# How to use steam table to solve the following:?

A compressor adiabatically & reversibly compresses a mixture of saturated water and steam from a pressure 1.01 bar and specific volume of 1.5 m^3/kg to 0.313 m^3/kg. USE STEAM TABLES to find the following:

a) fraction of steam at the compressor entrance.

b) the exit entropy in kJ/kgK

c) The exit pressure in bar.

I have the Thermodynamic and Transport Properties of Fluids steam table (by Rogers ad Mayhew). I have no idea how to use it to solve for the above. Please help me. Best answer for the first person to offer help :-) Thanks!

### 2 Answers

- az_lenderLv 77 years agoBest Answer
Go to some page entitled "Saturated Water Properties, SI Units" or like that.

Part(a)

At exactly 1 bar, the specific volume of the steam portion would be 1.694 m^3/kg.

At 1.013 bar, the specific volume of the steam portion would be 1.673 m^3/kg.
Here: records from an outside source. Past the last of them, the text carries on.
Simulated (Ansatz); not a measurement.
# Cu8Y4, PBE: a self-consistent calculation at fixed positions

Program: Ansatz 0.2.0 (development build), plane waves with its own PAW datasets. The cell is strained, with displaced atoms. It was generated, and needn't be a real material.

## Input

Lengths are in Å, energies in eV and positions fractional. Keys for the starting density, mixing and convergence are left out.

Therefore, at 1.01 bar, the specific volume of the steam portion will be around 1.678 m^3/kg.

The specific volume of the water portion will be very close to 0.001 m^3/kg,

so if the specific volume of the mixture is 1.50 m^3/kg, you have

1.678 F + 0.001(1-F) = 1.500

where "F" is the fraction of steam.

1.677 F = 1.499 => F = 89.4%

(b) I think the "adiabatically & reversibly" means that delta-S = 0.

Therefore, we just have to find the ENTRANCE entropy,

On the tables I'm looking at, the entropies of water and steam respectively are

1.307 kJ/(kg K) and 7.358 kJ/(kg K for 1.01 bar.

For a mixture that's 89.38% steam, the specific entropy would be

(0.1062)(1.306 kJ/kg K) + (0.8938)(7.358 kJ/kg K) = 6.715 kJ/(kg K)

This is the entrance entropy, but I believe it's the exit entropy as well.

(c) So we need to find a pressure where a specific volume of 0.313 m^3/kg

could correspond to a specific entropy of 6.715 kJ/(kg K).

At 543.1 kPa, the specific volume of the steam portion is 0.3468 m^3/kg

and at 617.8 kPa, the specific volume of the steam portion is 0.3071 m^3/kg.

For the moment, I'm going to fudge the volume of the water portion, which will

account for no more than 1/300 of the overall volume.

If the specific volume of steam portion is (let's say) 0.314 m^3/kg,

then the pressure should be about

617.8 kPa - (7/38.7)(617.8 kPa - 543.1 kPa) = 604 kPa

but let's see what steam fraction that gives in entropy-land...

Specific entropy of saturated steam at 604 kPa would be about 6.758 kJ/(kg K),

and the specific s of saturated water at 604 kPa would be about 1.934 kJ/(kg K).

For this to end up as a specific entropy of 6.715 kJ/(kg K),

we would need

6.758 F + 1.934 (1 - F) = 6.715

4.824 F = 4.781 and F = 99%, which makes no sense to me.

I would be thinking the steam fraction should decrease in the compression.

So you can't trust my answer to part (c) [604 kPa absolute],

but I'm pretty comfortable with parts(a) and (b).